Going beyond counterparty default risk, as expected exposures go up, the expected amount of collateral that must be supplied goes up. Collateral use is expensive. In an OTC market without a CCP, whatever collateral is supplied by one counterparty is received by another, so the net use of collateral is always zero. The need to supply collateral is nevertheless onerous, for several reasons. First, some individual counterparties on a given day will supply more collateral to others than others supplied to them. The net drain on the assets that could be supplied as collateral is costly, because of the lost opportunity to use that collateral for secured borrowing, as a cash management buffer, or for securities lending as a rent-earning business. Second, there is a question of the timing of collateral settlement. One must often supply collateral to a particular counterparty on a given day before collateral is received from another counterparty. If this were not the case, for instance, there would be no specials in treasury repo markets. This sort of frictional demand for collateral, analogous to the demand for money that arises from a limited velocity of circulation of money, is considered by Duffie, Gârleanu, and Pedersen (2002). So long as the average cost of supplying collateral to others is larger, on average, than the average benefit of receiving collateral from others, a market with poorer netting efficiency is also a market with higher net cost of collateral use. For a simple illustration, if the amount of collateral to be supplied is on average some multiple U of exposure, and if the average benefit b per unit of collateral value received is less than the average cost c per unit of collateral value supplied, then the average net expected cost to an entity of collateral usage arising from counterparty exposure is (cb )U ϕ N ,K . where ϕ N ,K is the average total expected exposure measure defined above. Under market stress, collateral demand from derivative counterparties could exacerbate the liquidity problem of an already weakened dealer bank, as explained by Duffie (2010).

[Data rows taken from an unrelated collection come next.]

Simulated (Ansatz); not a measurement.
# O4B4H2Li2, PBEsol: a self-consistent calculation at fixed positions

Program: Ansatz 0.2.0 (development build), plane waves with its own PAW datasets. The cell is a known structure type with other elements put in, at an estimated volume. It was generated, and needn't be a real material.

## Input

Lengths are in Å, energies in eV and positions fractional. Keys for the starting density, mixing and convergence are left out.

Although average expected exposure, after netting and before collateral, is a reasonable measure of a market’s netting efficiency and is closely related to systemic risk, this measure misses some important aspects of systemic risk. Most importantly, this measure does not consider the joint determination of defaults across entities. In particular, as opposed to the joint solvency analysis of Eisenberg and Noe (2001). our netting efficiency measure does not consider the implications of jointly determined defaults in a network of entities. For example, the likelihood that entity i cannot cover its payments to j plays a causal role in determining the likelihood that entity j cannot cover its payments to entity m. and so on. Adding a CCP could in principle increase or decrease the potential for jointly determined defaults, depending on the capitalization of the CCP and of the clearing entities, and on the collateralization standards of bilateral netting and central clearing. In addition to the capital that it holds, a CCP is typically backed by member guarantees. (See the appendix of Duffie, Li, and Lubke 2010 .) An analysis of the implications of a CCP for the joint solvency of its members is beyond the scope of our research.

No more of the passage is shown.